The last time Jabbar Collins asked a judge to order a new trial to prove that he wasn’t the one who had shot down a rabbi collecting rent on a Sunday afternoon in Bushwick in 1994, he earned only scorn.
Brooklyn Supreme Court Justice Robert Holdman laughed the papers straight out of his courthouse. Collins’s claims that the Brooklyn District Attorney’s Office had withheld massive amounts of information about the three witnesses whose testimony had sent him to prison, wrote Holdman, were “wholly without merit, conclusory, incredible, unsubstantiated, and, in significant part, to be predicated on a foundation of fraud.” The judge stopped just short of adding a few more years to the 34-to-life term that Collins was already serving just for wasting the court’s precious time.
Not that it necessarily had anything to do with it, but at the time of Holdman’s ruling, D.A. Charles J. Hynes was conducting a scorched-earth probe of judicial and political corruption that had the Brooklyn legal bench trembling. Three judges and the head of the Democratic Party already stood convicted. Grand juries were blitzing the borough with subpoenas. Court Street was in near-panic. Not that it had anything to do with it, but the Assistant D.A. accused by Collins of railroading him happened to be the same one overseeing this full-court investigative press, the head of the rackets division, one very tough and accomplished prosecutor named Michael Vecchione.

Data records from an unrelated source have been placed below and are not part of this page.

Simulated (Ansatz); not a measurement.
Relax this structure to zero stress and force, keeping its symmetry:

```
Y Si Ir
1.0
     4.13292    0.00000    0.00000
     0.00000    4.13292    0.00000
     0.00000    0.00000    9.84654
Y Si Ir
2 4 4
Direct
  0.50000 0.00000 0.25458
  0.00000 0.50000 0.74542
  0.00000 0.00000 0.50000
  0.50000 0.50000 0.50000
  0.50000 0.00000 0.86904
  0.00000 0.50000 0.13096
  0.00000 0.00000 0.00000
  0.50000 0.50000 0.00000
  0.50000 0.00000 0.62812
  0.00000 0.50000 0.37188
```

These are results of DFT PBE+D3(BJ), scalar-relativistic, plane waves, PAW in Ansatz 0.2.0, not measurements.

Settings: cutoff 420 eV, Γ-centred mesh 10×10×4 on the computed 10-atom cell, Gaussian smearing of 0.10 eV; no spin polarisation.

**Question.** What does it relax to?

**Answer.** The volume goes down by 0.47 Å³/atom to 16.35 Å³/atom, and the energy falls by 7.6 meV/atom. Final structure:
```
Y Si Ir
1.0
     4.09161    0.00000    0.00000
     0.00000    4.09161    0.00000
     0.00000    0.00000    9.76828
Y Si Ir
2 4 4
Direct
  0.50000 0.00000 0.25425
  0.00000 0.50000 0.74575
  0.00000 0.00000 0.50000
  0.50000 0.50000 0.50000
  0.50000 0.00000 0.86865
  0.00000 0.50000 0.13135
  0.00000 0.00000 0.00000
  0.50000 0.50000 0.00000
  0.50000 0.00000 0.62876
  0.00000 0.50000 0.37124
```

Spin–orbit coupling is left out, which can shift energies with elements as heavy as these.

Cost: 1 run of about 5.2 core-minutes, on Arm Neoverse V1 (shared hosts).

Last week, a different judge in a different Brooklyn courthouse had a very different take after reviewing Collins’s complaint. On the fourth floor of the federal court on Cadman Plaza, Judge Dora Irizarry treated three representatives of the D.A.’s Office to withering blasts: “I have to say the allegations made here are extremely troubling,” she said. “The whole history of this case is quite troubling.” She used the words “egregious” and “shocking” over and over. During the initial six-hour session on Collins’s writ of habeas corpus—that fundamental plank of justice that lets the unlawfully detained seek a hearing—Irizarry ticked off the allegations. There had been “misrepresentation to the jury on summation,” she said, “coercion of witnesses, and manipulation of other arms of the justice system.” It had started “from the very beginning of the case,” she said, repeating it in Latin to make sure her point was made: “Ab initio.”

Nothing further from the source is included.